The masks we wear.

If you’ve read much of what I’ve shared on social media, you may have noticed that a lot of it has changed over the past couple of years.

That’s the thing about spending time building something.

Or about making anything, really.

You can’t fake it forever.

Eventually, if you spend enough time with your work, the truth starts to bleed out.

It just finds a way.

Regardless of the grand story you want to tell.

You just start blurting out the words you need someone to hear.

I used to write about winning.

About leadership.

About the business of building.

All the right words in all the right places.

The copy was clear, confident, controlled.

And if you’d visited this site, even as recently as last week, you’d have found a lot of polish.

Neat headlines.

Strong statements.

The kind of language that wants to inspire.

If you’d asked the Homepage:

I was “An adventurer driven to help others push through difficulty, lean into change, and explore what’s possible.”

And the About page said (with a poor attempt at humility) that:

“I didn’t always get to spend my days growing careers, unlocking capability, and hanging out at the ocean.”

There even was a quote from T.S. Eliot, as though that might make the whole thing feel profound.

It was barely above the footer, of all places.

If you’re smiling at the above, or even cringing a little, it’s alright.

I am too.

It was a version of me who had it all figured out.

Systems to optimise.

Frameworks to scale.

A few questions, but mainly answers.

And enough advice to fill a few notebooks.

Part of me wants to say that all of it was meant to be helpful.

That it was meant to connect.

And both of those things are probably true.

But if I’m honest with myself, it was built mostly to hide.

To project a version of me I wanted the world to see.

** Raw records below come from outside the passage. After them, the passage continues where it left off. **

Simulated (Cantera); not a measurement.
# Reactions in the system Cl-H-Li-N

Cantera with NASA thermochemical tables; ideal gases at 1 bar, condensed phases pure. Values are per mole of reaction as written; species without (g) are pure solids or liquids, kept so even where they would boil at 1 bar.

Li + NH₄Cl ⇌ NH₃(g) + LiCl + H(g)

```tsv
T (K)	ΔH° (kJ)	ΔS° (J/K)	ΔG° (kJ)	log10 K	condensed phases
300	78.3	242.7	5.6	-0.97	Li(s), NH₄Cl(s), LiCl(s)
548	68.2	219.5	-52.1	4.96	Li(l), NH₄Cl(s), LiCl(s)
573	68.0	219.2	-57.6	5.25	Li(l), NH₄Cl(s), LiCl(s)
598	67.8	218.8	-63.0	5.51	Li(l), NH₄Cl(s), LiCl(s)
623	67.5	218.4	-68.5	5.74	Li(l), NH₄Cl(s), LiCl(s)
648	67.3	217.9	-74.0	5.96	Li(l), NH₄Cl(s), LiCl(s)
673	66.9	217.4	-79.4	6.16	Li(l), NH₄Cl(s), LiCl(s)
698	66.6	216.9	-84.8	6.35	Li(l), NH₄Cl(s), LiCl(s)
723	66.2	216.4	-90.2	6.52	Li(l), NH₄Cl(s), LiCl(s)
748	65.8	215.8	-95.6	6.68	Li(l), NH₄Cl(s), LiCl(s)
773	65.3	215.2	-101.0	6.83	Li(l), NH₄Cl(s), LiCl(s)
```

And protect the one I didn’t want to be.

It took a couple of close friends to help me realise just how much it was weighing me down.

Christopher White helped me put things into words.

Jet Xavier took me through an exercise at a retreat I attended a month or so ago.

Realistically, it was probably something I needed three years prior.

I’d done a lot of work by this point.

A lot of healing.

I’d learned how to open up.

But there was one exercise that hit me instantly.

It’s stayed in my mind every day since.

We each sat down, and were handed a plain white mask and a black marker.

Then, on the outside, we were told to write everything we wanted the world to see.

The way we show up.

Easy, right?

Supporter. Helpful. Kind. Hard-working. Organised. Dependable. Truthful. Giving. Business owner.

Risk taker. Builder. Thought leader. Goal-driven. Visionary. Self-aware.

And, if I’d been at this retreat three years earlier:

“An adventurer driven to explore what’s possible.”

Once we were all done, Jet had us flip the masks over.

And on the inside, he told us to write what we hid.

The marker in my hand, and many of those in my peripherals, were slower to move.

But eventually the truth started to come.

Uninspiring.

Disorganised.

Irresponsible.

Stressed.

Used.

Grief.

Worry.

Sadness.

Confusion.

Addiction.

Challenging desires.

Painful thoughts.

Loss.

Life.

It’s a strange feeling.

Staring at your own handwriting on both sides of a cheap cardboard mask.

Seeing this distance between the image you’ve curated, and the life you’ve lived so plainly.

Because the words on the outside were easy.

Probably always will be.

But the ones on the inside were still so much heavier, even years later.

They don’t roll off the tongue.

They don’t nurture the ego.

And they certainly don’t sound great in an email signature.

Again, I’d done so much work by this point.

Shared so much of the truth.

To people around me, and online too.

I was much more comfortable with myself, and who I was.

And no part of me was living in these darker states, the inside, every day.

Most of the time there weren’t even in my line of sight.

But the exercise made me realise I was still clenching my teeth.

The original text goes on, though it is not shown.